Mumbai witnessed yet another tragic incident of bomb blast on 13/07/11 and life stood still for some time. Since then, I have been feeling very wobbly emotionally. My usual chirpy self has hidden behind some dark cloud that keeps hovering around; chasing me like a killer, consumed with pursuit of unreasonable satiety. The questions proffered in my mind are macabre and so are the answers; very uncomfortable and suffocating.

Ignoring media's appetite for sensation even in grief stricken times seems veritable triumph. The social networking sites come across as embodiment of the common rage that is deeply rooted in our minds and which we share. When shocking events of this magnitude are packed in such short time, it is too much to comprehend! (Almost 20 people died and hundreds got seriously injured, in the bomb blasts!)

The very thought of not knowing, when such mindless killings would ever stop; where and when would these attacks happen again and would I and my family members/loved ones, be lucky next time and finding answer to the most disturbing question "why these killings", often leaves me with cerebral chaos. Every day, I keep telling myself, "It's a new day, full of hope! I won't let ANYTHING stop me from life" and struggle to hold on to it and keep afloat. Unknowingly, the anxiety and insecurity floats back in my mind that weighs my soul. Each passing day, I try to hold on to fragments of fragile optimism and feel like I am walking over thin ice!

When life suddenly presents us such tragic occurrences, we realize the comfort of unconditional love. We realize value of nurturing sensitivity, compassion, goodness and purposefulness that comes with the strong belief that life is a privileged energy to have and it helps garner immense strength, especially when faced with some tragic events.

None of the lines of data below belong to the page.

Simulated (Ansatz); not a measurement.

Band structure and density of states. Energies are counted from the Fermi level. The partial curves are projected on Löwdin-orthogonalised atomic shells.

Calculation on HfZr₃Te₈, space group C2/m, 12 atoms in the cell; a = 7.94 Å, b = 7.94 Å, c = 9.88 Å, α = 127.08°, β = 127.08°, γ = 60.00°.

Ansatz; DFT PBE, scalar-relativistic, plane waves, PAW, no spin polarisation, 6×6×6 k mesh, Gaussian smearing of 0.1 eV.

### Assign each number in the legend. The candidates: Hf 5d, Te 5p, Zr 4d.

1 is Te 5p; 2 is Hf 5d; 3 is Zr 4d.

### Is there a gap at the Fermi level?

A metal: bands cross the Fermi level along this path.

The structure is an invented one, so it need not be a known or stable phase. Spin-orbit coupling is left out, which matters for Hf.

It is strange how life poses situations that compel us to reflect within. The bomb blasts in Mumbai, again made me wonder, do we truly appreciate life till something tragic happens to us? Do we really know our blessings?   How little do we understand our joys? How often do we bring our best energy to spaces of awareness so that we appreciate what a beautiful gift life is?

 "Life is a shipwreck but we must not forget to sing in the lifeboats." - Voltaire. 
 
These days, I keep telling myself,again and again, "Smile today. Don't wait for tomorrow. Zindagi na milegi dobara.There is only one life. Enjoy to the fullest, every day." Do I sound like a life coach? I didn't intend to!